Remittances’ Regional Working Theories
The World Bank’s biannual update on migration and remittances points to an almost 10% jump in 2018 on the latter to $530 billion for low and middle-income countries, with double digit increases to Central and South Asia, although the pace is projected to slow this year for a $550 billion total. The sum exceeds foreign direct investment and official development assistance, with the biggest regional recipients China and India averaging $75 billion, followed by the Philippines and Pakistan at $35 billion and $20 billion respectively, and Bangladesh and Vietnam each with $15 billion. As a slice of gross domestic product the Kyrgyz Republic, Tajikistan and Nepal top the global pack at 30-35%, while by sub-region East and South Asia are roughly even with $150 billion in inflows for 4% annual growth.
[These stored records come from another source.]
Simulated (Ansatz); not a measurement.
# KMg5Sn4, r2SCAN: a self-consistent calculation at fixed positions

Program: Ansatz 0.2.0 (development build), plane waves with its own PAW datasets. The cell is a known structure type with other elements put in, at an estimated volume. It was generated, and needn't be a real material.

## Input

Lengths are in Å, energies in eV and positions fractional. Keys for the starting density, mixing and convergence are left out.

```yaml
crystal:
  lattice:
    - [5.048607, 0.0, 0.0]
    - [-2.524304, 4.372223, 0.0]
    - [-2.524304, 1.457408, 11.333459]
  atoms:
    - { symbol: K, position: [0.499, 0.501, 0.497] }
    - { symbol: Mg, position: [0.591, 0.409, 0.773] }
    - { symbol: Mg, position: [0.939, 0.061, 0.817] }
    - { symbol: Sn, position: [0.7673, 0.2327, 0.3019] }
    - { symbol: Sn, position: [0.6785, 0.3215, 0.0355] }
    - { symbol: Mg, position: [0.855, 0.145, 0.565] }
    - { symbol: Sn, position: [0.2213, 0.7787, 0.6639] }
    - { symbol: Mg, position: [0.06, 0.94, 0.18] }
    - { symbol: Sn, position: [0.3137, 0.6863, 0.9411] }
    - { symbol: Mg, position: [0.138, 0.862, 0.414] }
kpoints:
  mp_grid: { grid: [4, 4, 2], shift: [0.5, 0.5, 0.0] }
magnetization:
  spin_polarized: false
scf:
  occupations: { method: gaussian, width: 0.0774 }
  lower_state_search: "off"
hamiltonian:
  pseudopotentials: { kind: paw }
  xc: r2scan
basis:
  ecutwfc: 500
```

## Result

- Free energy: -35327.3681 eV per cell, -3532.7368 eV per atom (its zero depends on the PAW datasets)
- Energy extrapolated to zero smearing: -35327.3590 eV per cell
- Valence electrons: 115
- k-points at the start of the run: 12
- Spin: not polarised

Emerging markets in the Gulf, Russia and China are also large outflow sources, with Saudi Arabia and the United Arab Emirate both accounting for $40 billion, compared with the US’ leading tally of $70 billion. While overall emerging economy economic growth should be “stable” this year, the publication highlights “downside risks” including commodity and geopolitical swings and trade and anti-immigration curbs. The 4% estimated annual spurt, less than half last year’s clip, is also due to stubborn remittance costs still at 7%. Correspondent banks continue to “de-risk” in the developing world under anti-money laundering and terror financing mandates, superseding the 3% Sustainable Development Goal.
South Asia has the lowest cost average at 5%, around half Sub Sahara Africa’s. Banks are the priciest intermediaries, and national post offices in exclusive relationships as in India also impose a premium. The International Labor Organization is spearheading a parallel effort to reduce recruitment charges, and ministers from a dozen Asian countries recently committed to a “zero cost” processing goal. Excessive fees resulted in Nepal’s emigration suspension into Malaysia last year before a new bilateral pact was signed.
According to the United Nations worldwide migrants and refugees combined are 270 million, and nationalization policies in Gulf Cooperation Council hosts translated into 30% job shrinkage from Bangladesh and Pakistan. Japan agreed to admit 350,000 skilled workers from ASEAN and Indochina over the next five years. Thailand in contrast has deported tens of thousands of undocumented entrants from Cambodia and Myanmar. A 2018 Global UN Compact on Migration was endorsed throughout Asia to standardize family, money transfer and employment practices, but is at an early stage and not legally binding since a treaty was a political non-starter.
The East Asia-Pacific region’s remittance toll is at the global 7% median, with Thailand’s the steepest at 15%. Cambodia has started to send nationals to Kuwait, and Japan is the fastest-growing destination for Vietnamese, absorbing half the 140,000 in formal work abroad programs last year. Central Asian low-skill migrants benefited from Russian economic recovery, with Uzbekistan’s $4 billion the remittance leader. In Pakistan and Sri Lanka 2018 inflows were only “moderate” with a 5% increase, as both were dropped from cross-border banking networks on “strategic deficiencies” described by the anti-laundering Financial Action Task Force. This balance of payments support was over 5% of GDP, and in a last-ditch measure to shore up reserves before turning to outside bilateral and multilateral lines, Pakistan’s government introduced a retail investor instrument to attract worker foreign exchange. It was tax exempt and brought in $1 million on a $5000 minimum allocation immediately after launch, but hardly changed the negative net position forcing another International Monetary Fund rescue.
Through the end of June, Pakistan was the worst performer on the Morgan Stanley Capital International core emerging market index with a 17% fall, as the details of the $6 billion 3-year IMF arrangement were finalized. Prime Minister Imran Khan reversed initial defiance when he could only gain limited relief from Gulf and China allies also recognizing “misaligned economic policies,” in the words of the Fund’s staff report. Fiscal deficits and an easy monetary stance, runaway public debt and weak tax collection, and exchange rate overvaluation and international reserve depletion are among the mistakes demanding “urgent action” with release of the first $1 billion installment. The currency moves toward a float and banks will strengthen anti-laundering safeguards under the latest program, with steady remittances also a question of the Khan team honoring its sudden remit.